2015년 4월 22일 수요일

Reconfiguring multipath devices on a production system

About two weeks ago, I was working my way down a server health checklist during the 2 ~ 5 A.M. maintenance window on an early Tuesday morning. Among four application servers running RHEL 6.4, one of them showed an incorrect number of LUN's (Logical Unit Number) from the 3PAR SAN connected over fibre channel (fc).

Since there were 8 disks in the array on the SAN and 8 fc paths from SAN-to-switch and switch-to-server, 64 LUN's should have appeared when I invoked multipath -ll (or more accurately, multipath -ll | grep sd | wc -l), but instead only 38 showed up.

Inside /etc/multipath.conf there is a blacklist {} section containing wwid's for the devices multipathd is supposed to ignore, like local disks. In addition to blacklisting individual devices by wwid, you can also specify classes of devices that multipathd should ignore by using the devnode keyword. Unfortunately, there was a problem with one particular devnode blacklist:

devnode "^(ram|raw|loop|fd|md|dm-|sr|scd|st|sda)[0-9]*"

Can you find a problem with the above device blacklist statement?

Earlier I mentioned that an 8-disk array was connected to a Linux server by fc cables constituting 8 paths. This means that 64 LUN's / multipath devices should appear on the server. Assuming that the local disks are /dev/sda, /dev/sdb, /dev/sdc, and /dev/sdd, the SAN multipath devices with 64 LUN's will take up the device names /dev/sde through /dev/sdbi

The incorrect devnode blacklist above will correctly blacklist /dev/sda which is a local disk, but it will incorrectly exclude /dev/sdaa, /dev/sdab, ... /dev/sdaz
which comes to 26 multipath devices. Therefore only 64 - 26 = 38 LUN's were appearing.

After removing 'sda' from the above devnode blacklist statement, I had to notify our client that they would have to stop any applications running on the SAN multipath devices so that I could unmount the partitions on the SAN disks.

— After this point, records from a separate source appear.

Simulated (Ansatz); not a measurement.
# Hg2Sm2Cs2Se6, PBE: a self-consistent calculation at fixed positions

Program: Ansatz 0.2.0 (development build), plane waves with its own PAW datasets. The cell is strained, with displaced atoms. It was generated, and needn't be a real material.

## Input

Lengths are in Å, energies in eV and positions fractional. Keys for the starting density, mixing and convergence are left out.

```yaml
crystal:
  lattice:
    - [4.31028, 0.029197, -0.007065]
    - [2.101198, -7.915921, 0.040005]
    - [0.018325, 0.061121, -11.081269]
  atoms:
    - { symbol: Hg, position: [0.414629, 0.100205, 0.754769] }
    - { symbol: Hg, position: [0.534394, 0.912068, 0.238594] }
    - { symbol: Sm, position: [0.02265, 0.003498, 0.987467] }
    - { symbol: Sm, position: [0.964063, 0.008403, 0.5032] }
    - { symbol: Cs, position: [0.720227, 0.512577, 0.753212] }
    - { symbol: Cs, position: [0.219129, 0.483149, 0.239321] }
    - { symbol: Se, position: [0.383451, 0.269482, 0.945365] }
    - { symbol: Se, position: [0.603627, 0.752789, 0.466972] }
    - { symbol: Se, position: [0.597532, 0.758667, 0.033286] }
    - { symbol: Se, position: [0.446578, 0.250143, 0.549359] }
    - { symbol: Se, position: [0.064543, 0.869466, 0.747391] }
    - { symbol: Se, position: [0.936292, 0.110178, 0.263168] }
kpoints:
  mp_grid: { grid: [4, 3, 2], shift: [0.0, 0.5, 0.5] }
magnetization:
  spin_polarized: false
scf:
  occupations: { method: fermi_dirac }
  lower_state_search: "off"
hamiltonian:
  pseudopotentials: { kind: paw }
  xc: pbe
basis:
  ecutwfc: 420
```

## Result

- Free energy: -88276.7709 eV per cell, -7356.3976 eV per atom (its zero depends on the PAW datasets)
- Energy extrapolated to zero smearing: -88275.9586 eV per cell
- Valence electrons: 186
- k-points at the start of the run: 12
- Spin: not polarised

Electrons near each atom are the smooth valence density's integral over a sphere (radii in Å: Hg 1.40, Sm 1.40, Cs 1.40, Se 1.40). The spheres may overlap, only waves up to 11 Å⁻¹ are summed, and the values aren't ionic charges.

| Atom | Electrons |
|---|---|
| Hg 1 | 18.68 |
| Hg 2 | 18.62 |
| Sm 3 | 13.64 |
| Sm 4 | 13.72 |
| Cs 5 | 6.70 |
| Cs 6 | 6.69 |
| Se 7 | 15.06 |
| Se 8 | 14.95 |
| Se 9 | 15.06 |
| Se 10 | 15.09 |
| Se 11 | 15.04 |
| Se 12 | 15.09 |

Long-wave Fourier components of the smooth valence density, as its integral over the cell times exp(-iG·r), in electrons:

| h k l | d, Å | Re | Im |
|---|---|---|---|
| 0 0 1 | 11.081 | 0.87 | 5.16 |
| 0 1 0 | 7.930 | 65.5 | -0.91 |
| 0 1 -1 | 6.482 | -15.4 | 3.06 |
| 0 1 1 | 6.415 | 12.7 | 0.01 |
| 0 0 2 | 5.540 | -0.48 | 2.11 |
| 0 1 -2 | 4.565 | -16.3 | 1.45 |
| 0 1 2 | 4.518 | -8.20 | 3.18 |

After the dev team brought their applications down, I tried to umount the partitions, but umount complained the devices were still busy. Apparently there were still some leftover threads locking files on the SAN devices. To find the PID's of the processes with files open on the SAN disks, I used lsof /foo which should return something like the following:

# lsof /foo
COMMAND   PID  USER   FD   TYPE DEVICE SIZE/OFF      NODE NAME
bash    34266 user1  cwd    DIR 253,14     4096 376176642 /foo/my_app/data01
...

The PID can be seen in the second field of the output lines. Simply kill -15 34266 (or kill -9 ... if that doesn't work) and retry umount /foo

Despite unmounting all the mount points on the multipath devices, when I tried to flush all unused multipath device maps with multipath -F to proceed with reconfiguring the device mappings, I got the following:

# multipath -F
Apr 07 05:44:24 | mpathh: map in use
Apr 07 05:44:24 | mpathg: map in use
Apr 07 05:44:24 | mpathf: map in use
Apr 07 05:44:24 | mpathe: map in use
Apr 07 05:44:24 | mpathd: map in use
Apr 07 05:44:24 | mpathc: map in use
Apr 07 05:44:24 | mpathb: map in use
Apr 07 05:44:24 | mpatha: map in use

Although the mountpoints on the multipath devices are no longer in use, if there are LVM partitions on the SAN disks, the volume group and logical volumes are probably still active. Although you can deactivate each LV individually with lvchange -an /dev/VGname/LVname it is easier to just deactivate the entire VG residing on the SAN disks using vgchange -an VGname

Now I can flush the multipath config data with multipath -F, reload the changes in /etc/multipath.conf with service multipathd reload and finally restart the multipath daemon with service multipathd restart

Now I want to check if 64 LUN's show up. I type multipath -v2 to enable maximum verbose output, then retry multipath -ll

Now that all 64 LUN's appear over 8 paths, it is time to reactivate the Volume Group with vgchange -ay VGname and to remount the file systems.

*Note: My fellow engineers sometimes use dmsetup remove dm-name to flush the device-mapper cache if vgchange -an fails to deactivate an LVM Volume Group. Apparently using dmsetup remove does not delete any data; all partitions are still intact on disk, but it allows you flush device-mapper data. This is useful if multipathd complains that device maps are still in use on disks that you want to reconfigure for multipathing.

Using this method, once you have fixed the multipath setup, you must then recreate the PV, VG, and LV's exactly the same as the original except you must not run mkfs on the "new" LV's, as the old data is still intact on disk. Simply remount the LV's and everything should be OK.